A 12 month prison sentence, discounted from 18 months for a guilty plea, was not excessive for a mother who claimed £55,000 in child tax credit to which she was not entitled, over more than five years, although her then partner was abusive and failed to provide properly for her and her children, the Criminal Appeal Court has held.

Lord Matthews and Lord Pentland gave the decision in refusing an appeal by RA, who had claimed the benefit between May 2012 and January 2018, certifying that she was a single parent when she was living with her partner who was in full time employment. During this time she had notified changes in circumstances such as the birth of a child and changes in childcare costs. 

At time of sentence it was said that RA, a first offender was the primary carer of six children under 16. The father of the eldest child was deceased. Her partner during the relevant period had been physically and emotionally abusive towards her; he was dependent on alcohol, absent for periods, and failed to provide financially for her and the children. She had not led a lavish lifestyle; she was now living with a new partner, the father of her youngest child (five months old at the appeal hearing). He was willing and able to care for the children in the event of a custodial sentence. RA was making repayments of £100 a month but was unlikely ever to repay the full amount. 
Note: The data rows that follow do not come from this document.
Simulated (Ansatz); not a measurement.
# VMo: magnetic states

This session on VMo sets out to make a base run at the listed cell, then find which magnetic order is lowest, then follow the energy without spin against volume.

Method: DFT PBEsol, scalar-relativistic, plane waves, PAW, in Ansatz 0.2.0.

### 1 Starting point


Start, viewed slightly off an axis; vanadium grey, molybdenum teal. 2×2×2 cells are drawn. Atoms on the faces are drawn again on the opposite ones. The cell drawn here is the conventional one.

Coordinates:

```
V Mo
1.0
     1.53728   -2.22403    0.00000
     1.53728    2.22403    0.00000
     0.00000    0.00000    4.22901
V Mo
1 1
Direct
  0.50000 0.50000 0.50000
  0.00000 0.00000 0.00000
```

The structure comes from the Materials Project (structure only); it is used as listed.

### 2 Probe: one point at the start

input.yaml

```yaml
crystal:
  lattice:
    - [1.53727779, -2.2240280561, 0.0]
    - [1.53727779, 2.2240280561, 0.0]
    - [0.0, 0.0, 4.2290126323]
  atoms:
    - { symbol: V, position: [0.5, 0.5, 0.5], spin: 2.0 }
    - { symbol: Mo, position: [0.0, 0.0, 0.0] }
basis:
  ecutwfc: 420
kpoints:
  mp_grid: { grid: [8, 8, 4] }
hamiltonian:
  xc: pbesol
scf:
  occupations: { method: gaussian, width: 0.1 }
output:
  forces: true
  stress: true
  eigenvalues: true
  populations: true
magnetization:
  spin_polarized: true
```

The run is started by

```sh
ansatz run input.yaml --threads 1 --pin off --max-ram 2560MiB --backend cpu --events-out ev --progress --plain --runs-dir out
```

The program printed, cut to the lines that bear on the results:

The sheriff had regard to the guideline case of Gill v Thomson (2010) in deciding that only a custodial sentence was appropriate. Despite RA's family circumstances, the circumstances could be said to be sufficiently exceptional to justify an alternative to custody where she would retain her tenancy and where her new partner could care for the children whilst she was in custody.

Lord Pentland, who gave the opinion of the court, said there could be no doubt that, in view of the large sum defrauded, a custodial sentence would normally be required in terms of the guidelines approved in Gill v Thomson. "The circumstances would have to be truly exceptional to justify the imposition of a non-custodial penalty in a case where such a large sum of state benefits had been fraudulently obtained. Having given close consideration to all the circumstances of the present case, we are unable to say that a non-custodial disposal would be appropriate."

RA had "persisted in a prolonged course of conscious dishonesty", he continued. "We acknowledge the various difficulties that the appellant faced with her former partner, but we do not consider that these were sufficient to justify fraud on such a substantial and sustained scale. As the sheriff aptly observed, it is important to ensure consistency and predictability in sentencing in cases of this type. That was why sentencing guidelines were issued by the court in Gill v Thomson. There is no basis for departing from the guidelines in the present case. A custodial sentence was, in our view, amply merited."

The court could not fault the sheriff's approach in selecting the length go sentence and the appeal was refused.